Closed welterde closed 9 years ago
Thanks for the report @welterde. We do want to reduce memory usage, and I don't think there is any objection in principle to using cython, though I don't think that alone would fix the problem. I know @crawfordsm has some code that does something like what you have implemented, breaking images up into chunks and combining one chunk at a time.
Could you please send some more details about what you are doing? These would be helpful:
Thanks!
Having cython operate on mmap'ed data should reduce memory consumption to one full image + some smallish buffers it operates on, shouldn't it?
That's indeed something I missed.. so I guess I should convert it to int32 beforehand so it stays memory-mapped?
int32 or float32; anything without scaling should improve memory performance since it can be memory mapped. Right now your unsigned int images are being read into memory after being scaled, and converted to float32 in the process (unless you pass the right arguments to CCDData.read
(any arguments are passed through to astropy.io.fits
)).
The upshot is the total memory usage might be as high as 840MB: 4k4k(4+1)*10...the (4+1) is for the data (4 bytes) and the mask (1 byte).

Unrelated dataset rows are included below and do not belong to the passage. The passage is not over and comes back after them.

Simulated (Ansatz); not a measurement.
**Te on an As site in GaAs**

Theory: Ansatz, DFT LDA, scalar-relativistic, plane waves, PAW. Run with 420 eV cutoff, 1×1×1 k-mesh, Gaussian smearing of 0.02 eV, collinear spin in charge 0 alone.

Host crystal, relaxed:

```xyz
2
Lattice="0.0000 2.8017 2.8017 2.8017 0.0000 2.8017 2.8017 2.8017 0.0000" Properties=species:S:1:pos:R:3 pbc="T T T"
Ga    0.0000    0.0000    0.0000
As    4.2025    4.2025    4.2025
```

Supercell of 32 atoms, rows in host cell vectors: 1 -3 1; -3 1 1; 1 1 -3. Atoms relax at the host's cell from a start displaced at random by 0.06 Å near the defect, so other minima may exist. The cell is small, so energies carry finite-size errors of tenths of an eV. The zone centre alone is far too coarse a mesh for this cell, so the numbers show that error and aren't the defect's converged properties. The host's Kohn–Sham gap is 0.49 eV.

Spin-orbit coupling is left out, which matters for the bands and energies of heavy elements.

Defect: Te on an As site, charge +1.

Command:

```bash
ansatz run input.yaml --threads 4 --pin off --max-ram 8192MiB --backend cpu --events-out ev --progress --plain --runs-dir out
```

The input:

I'll try to take a look at this alter this week; we might very well be able to reduce the usage by being more careful to create references to the images rather than copies.
@welterde -- I took a closer look today and there are some easy changes that can be made to reduce memory usage:
Combiner
class creates a numpy masked array with data type float64
, so in your case the memory usage for 10 images is 4k_4k_10*(4 + 8 + 1) ~ 2GB. There wasn't a deliberate choice to use float64
here, it just seems to be what numpy defaults to (at least on my mac). Combiner
makes a copy of the data rather than using references to it. For the mask that probably makes sense, since clipping can change the mask and it isn't clear whether the user would want the mask on the original data changed. Not sure how to fix this, but don't think it would require a huge change in the code.Do you have any interest in putting together a pull request to do the first change (and maybe the second)? I'm happy to walk you through both the change that would need to be made and the pull request process.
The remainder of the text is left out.